SUPERIOR, WIS. – Robert Thomas West, 44, was sentenced Thursday to more than seven years in a Wisconsin prison, plus four years of extended supervision, for his role in dismembering Ricky Balsimo Jr. and the lengths he went in covering up the murder of his longtime St. Paul friend.

West, of South Range, Wis., didn't operate the power tools used to mutilate Balsimo's body, but he revived a longtime idea he had about what to do if he happened on a situation like this one: dispose of the body in weighted containers in the depths of Lake Superior.

West took the killer — his friend Jacob Colt Johnson — to a recreational vehicle in rural Wisconsin, gathered the tools and manned a fire outside while Johnson cut the body to pieces. Then West burned the bloodied clothing and bleached the RV, drove weighted buckets up the North Shore to Grand Portage, and dropped them off the side of a commercial fishing boat into the lake. He dismantled the gun and tossed it in Middle Lake.

Johnson was sentenced last month to 40 years in Cook County District Court for Balsimo's murder, and West was sentenced in August to 15 years in prison in Minnesota for his role in Balsimo's death.

West was arrested after the murder on drug charges and offered law enforcement officials information about Balsimo, whose family had been looking for him in Duluth and Superior for about a month.

In outlining West's role, Douglas County Judge George Glonek described the scene as "heinous" during the sentencing, the result of a plea agreement in which West didn't stand trial in Wisconsin and testified against Johnson.

West participated in Thursday's sentencing via phone from the state correctional facility in Faribault, after a miscommunication with staff that made Zoom impossible.

Balsimo's parents, Kim and Rick, and sister Raquel Turner, all dressed in shirts and sweatshirts emblazoned with Ricky's face, made the trip to Superior from St. Paul to offer victim impact statements — which they have done again and again as three defendants in the case have been sentenced, two in both Minnesota and Wisconsin courts.

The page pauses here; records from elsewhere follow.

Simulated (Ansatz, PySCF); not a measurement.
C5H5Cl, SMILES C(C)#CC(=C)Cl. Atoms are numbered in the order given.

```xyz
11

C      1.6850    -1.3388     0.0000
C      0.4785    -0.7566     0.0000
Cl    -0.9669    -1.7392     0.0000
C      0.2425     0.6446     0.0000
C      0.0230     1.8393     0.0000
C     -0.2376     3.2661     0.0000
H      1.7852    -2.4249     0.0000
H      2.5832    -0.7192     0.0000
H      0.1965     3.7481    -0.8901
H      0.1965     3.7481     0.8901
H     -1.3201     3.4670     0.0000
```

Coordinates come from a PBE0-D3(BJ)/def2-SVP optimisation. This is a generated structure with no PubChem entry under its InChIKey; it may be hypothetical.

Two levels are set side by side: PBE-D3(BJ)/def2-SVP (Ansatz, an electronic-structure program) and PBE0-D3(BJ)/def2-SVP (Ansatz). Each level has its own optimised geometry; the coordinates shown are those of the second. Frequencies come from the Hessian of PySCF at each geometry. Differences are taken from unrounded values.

As part of the plea deal, prosecutors dropped a few drug charges against West. He interrupted the sentencing to ask whether they would appear on his record and affect his ability to get a job after he is released.

It was a moment that hit hard for the Balsimo family. "I hear Rob planning his life," said Kim Balsimo, Ricky's mother. "Asking if he's going to be able to make a job application. My baby didn't get that."

None of this has been satisfying for the Balsimo family, who did their own legwork and hired a private investigator to find Ricky. West was one of the people they asked to help with the search.

"That man drove my father around in the same truck he drove my brother's remains to Grand Portage in," Turner said. She called it a "smack in the face" that West didn't have to face them in court.

While driving through the Twin Cities in July 2021, Johnson fatally shot Balsimo in his Audi. Two other passengers ran off into the night and Johnson returned to Superior by way of back roads with the 35-year-old sprawled dead in the back seat.

According to court documents, Johnson enlisted West to dispose of Balsimo's body. Before they did anything else, however, they parked on a residential street, covered the body and attended Johnson's daughter's birthday party at a Duluth hotel.

During his trial in Grand Marais, West provided a grim, matter-of-fact narrative about how Johnson used power tools to dismember Balsimo's body. As Johnson worked, West burned some of the evidence and later made a run to a Menard's store for more tools and clothing.

A short time later, West and another accomplice, Tommi Hintz, drove up the North Shore to Grand Portage. West went out in a chartered boat and dropped the buckets and totes containing Balsimo's body into Lake Superior.

The Balsimo family later received a late-night phone call from Hintz that led to divers finding Ricky's body.

Johnson claimed self-defense during his trial in Minnesota, saying Balsimo was waving a knife and threatening to kill him and his daughter's mother, who was driving the car they were in. He pleaded no contest in Wisconsin as part of a plea deal, and will spend seven and a half years in prison for mutilating a corpse.